How to Use Call Options for Gains
Out of all the vehicles and strategies an investor has, the simple call option (or the long call) has the biggest bang for the buck for bullish speculators. There are two basic considerations for success in using call options to make big gains: content (the underlying asset) and timing.
The underlying asset is key
The big secret to success with options actually has little to do with options; success ultimately depends on the underlying asset. You don’t have to be an expert with options, but you should be as proficient as possible with the underlying asset.
An option is not an investment or asset; it’s a derivative. That means that it derives its value from something else. If the underlying asset is doing well, then the call option will derive value from that. If the underlying asset is having a bad day, then the attached call option will have a really bad day.
One speculator opened a futures account with $90,000 in February 2004. He decided to buy call options on a commodity: oil. He didn’t know call options as well as he knew the oil market. As you may know, 2004 was a bullish year for oil. How did this speculator do?
By December 2004 (less than 11 months later), that account was worth about $1.1 million. That doesn’t include more than $300,000 that he took out of the account during the year to cover some of his living expenses. This is a spectacular — and true — example of what you can accomplish if you thoroughly research a market and understand its fundamentals (supply and demand and such).
Now, keep in mind that you don’t have to speculate with such a large amount. Percentagewise, you could have had similar results with much less.
Timing is everything else
Options sometimes seem to observe Murphy’s Law. If you buy an option that will expire in five months, the event you’re waiting for will happen in the sixth month. In other words, although you could be totally right about an asset going up, you might get in too soon or fail to buy an option with enough time on it.
If you have a choice between buying ten options with a six-month time frame or two options with a ten-year time frame, definitely choose the latter. One person who bought 100 call options on a high-profile stock that were expiring in about three weeks, but the desired outcome came much later. Meanwhile, those (very brief!) options expired worthless, and she lost $32,000.
Options that are called Long-term Equity AnticiPation Security (LEAPs) have a shelf-life of one, two, or three years — possibly longer in some markets.
Timing your entry and exit points will increase your chances of success. Keep these points in mind when you’re ready with your option order:
When possible, buy a call option on a down day for your chosen asset. Options react to market volatility (up or down), so make that movement work for you. When an underlying asset is being hammered in the market, the options attached to it will be doubly hammered. That means a good buying opportunity for options.
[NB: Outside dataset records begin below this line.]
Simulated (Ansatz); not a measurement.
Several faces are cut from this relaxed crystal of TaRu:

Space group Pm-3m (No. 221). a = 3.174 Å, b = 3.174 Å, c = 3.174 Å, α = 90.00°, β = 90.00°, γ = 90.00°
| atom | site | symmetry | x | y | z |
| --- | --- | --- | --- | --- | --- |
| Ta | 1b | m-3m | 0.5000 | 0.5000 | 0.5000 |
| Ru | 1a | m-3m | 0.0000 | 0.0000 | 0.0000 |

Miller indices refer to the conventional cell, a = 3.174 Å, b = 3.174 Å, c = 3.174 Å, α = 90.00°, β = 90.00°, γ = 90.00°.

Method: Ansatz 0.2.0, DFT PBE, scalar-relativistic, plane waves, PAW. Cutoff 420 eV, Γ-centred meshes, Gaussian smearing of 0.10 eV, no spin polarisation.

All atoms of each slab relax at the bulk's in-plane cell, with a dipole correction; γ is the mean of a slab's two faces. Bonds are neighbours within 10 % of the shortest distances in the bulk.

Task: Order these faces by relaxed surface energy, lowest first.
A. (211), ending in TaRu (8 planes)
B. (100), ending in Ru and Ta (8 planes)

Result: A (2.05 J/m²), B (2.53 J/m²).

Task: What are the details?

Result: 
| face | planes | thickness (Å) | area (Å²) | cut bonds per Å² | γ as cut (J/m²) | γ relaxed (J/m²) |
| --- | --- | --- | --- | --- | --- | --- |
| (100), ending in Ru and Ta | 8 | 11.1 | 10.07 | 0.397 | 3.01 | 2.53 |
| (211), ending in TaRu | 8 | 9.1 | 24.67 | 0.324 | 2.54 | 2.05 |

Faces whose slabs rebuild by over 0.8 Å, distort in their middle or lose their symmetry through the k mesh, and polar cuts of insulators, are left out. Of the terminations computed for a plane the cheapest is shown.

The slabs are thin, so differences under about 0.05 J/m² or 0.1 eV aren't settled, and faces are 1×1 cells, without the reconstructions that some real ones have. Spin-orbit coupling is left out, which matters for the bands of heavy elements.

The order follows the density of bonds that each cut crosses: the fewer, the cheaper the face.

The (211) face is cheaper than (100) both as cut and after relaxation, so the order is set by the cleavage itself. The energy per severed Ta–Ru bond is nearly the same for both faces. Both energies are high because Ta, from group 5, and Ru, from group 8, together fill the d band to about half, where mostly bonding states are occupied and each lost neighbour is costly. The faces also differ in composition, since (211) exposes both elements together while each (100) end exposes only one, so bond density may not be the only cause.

When possible, write (sell) your covered call on an up day for your chosen asset. When an asset is having a strong up day, then the attached options will be higher, indicating an opportune time to write an option.
Buy multiple contracts. Seasoned traders buy multiple contracts so that they can cash out some to lock in a profit while allowing a few contracts to hang on for more potential gains.
Lock in profits. Options can be a great way to build wealth, but they aren’t a good way to preserve wealth. When you’re sitting on big gains (or just gains period!), take some chips off the table. No one was ever hurt taking profits. An option is ultimately a wasting asset that can lose value, even when the underlying asset looks strong and profitable.
When you start seeing gains, slowly cash in and seek to recoup your original investment. If you started speculating in options with $5,000, then take advantage of nice gains in your account to remove $5,000 and shift that money to cash or long-term investments (such as stocks, remember those things?). You’ll be glad you did.
Keep your emotions in check. Holding options is like holding a lit match — will you keep holding on until you’re burned? Options can magnify not only gains or losses but also emotions. Fear and greed are regular parts of the options market, so discipline is crucial for long-term success and sanity.
One speculator opened a futures account and funded it with $2,300. He bought gold call options. Gold went up sharply, and in four weeks his account was worth $80,000. He had the opportunity to cash out some of his positions but didn’t do so. What happened then? In the subsequent four weeks, gold fell by the same amount, and his options value shrunk to $22,000. Now if you only knew that he went from $2,300 to $22,000 in eight weeks, you might be impressed. But he’s probably kicking himself for not cashing out some of his positions when the value was around $80,000. The only thing worse than losing money with options is having gains within your grasp and then losing them.